Ryan calls for immediate mental health reform
02 December 2021
Member for Euroa and Deputy Nationals Leader Steph Ryan has again called on the government to back reforms to the mental health system that would legally recognise 4000 mental health professionals across the state.
Speaking in Parliament in response to the Public Accounts and Estimates Committee (PAEC) Report on the 2021-22 Budget Estimates, Ms Ryan echoed the concerns of the community as mental health services continue to be inaccessible in regional areas.
“The report’s statistics are startling; 17.1 per cent of rural Victorians who have been surveyed reported high or very high psychological distress rates and 33 per cent of individuals who accessed mental health services are in regional Victoria,” Ms Ryan said.
“We have a crisis facing our region, it’s devastating to hear the news that over the last six weeks there have been five suicides across Greater Shepparton and sadly these heartbreaking stories are becoming all too common.
“The government has rejected calls for funding for our amazing rural outreach worker who, like other mental health workers in our region, tells me that there is a complete shortage of trained professionals on the ground.”
Ms Ryan outlined the Victorian Nationals’ reforms that were previously blocked by the government despite their ability to rapidly change the mental health landscape.
“The Victorian Nationals’ plan would see counsellors recognised as mental health professionals, a move backed by the Australian Counselling Association,” Ms Ryan said.
“We have also urged the government to release provisionally trained psychologists to allow them to work immediately.
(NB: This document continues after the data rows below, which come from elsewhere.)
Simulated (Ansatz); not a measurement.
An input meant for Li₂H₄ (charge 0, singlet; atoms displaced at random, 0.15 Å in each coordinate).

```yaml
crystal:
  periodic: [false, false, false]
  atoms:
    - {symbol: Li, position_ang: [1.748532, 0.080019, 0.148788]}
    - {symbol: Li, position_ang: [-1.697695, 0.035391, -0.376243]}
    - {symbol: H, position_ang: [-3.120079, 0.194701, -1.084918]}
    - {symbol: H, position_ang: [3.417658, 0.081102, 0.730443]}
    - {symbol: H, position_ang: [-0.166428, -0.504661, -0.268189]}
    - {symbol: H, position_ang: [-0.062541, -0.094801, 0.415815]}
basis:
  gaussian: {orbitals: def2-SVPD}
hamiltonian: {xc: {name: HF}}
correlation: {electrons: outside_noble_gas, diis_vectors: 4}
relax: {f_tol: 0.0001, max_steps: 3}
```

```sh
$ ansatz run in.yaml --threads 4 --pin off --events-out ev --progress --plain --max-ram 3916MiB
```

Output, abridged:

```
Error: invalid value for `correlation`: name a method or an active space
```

“These reforms would free up an additional 4000 people into the mental health workforce, particularly people who could work in our state schools.
“When psychologists in our region have lengthy waiting lists of several years, these reforms aren’t just sensible, they are urgent and potentially lifesaving.
“The last 20 months of lockdowns have turned a pre-existing problem into a crisis.
“Regional Victorians should not face such a struggle to access mental health services just because of where they live.”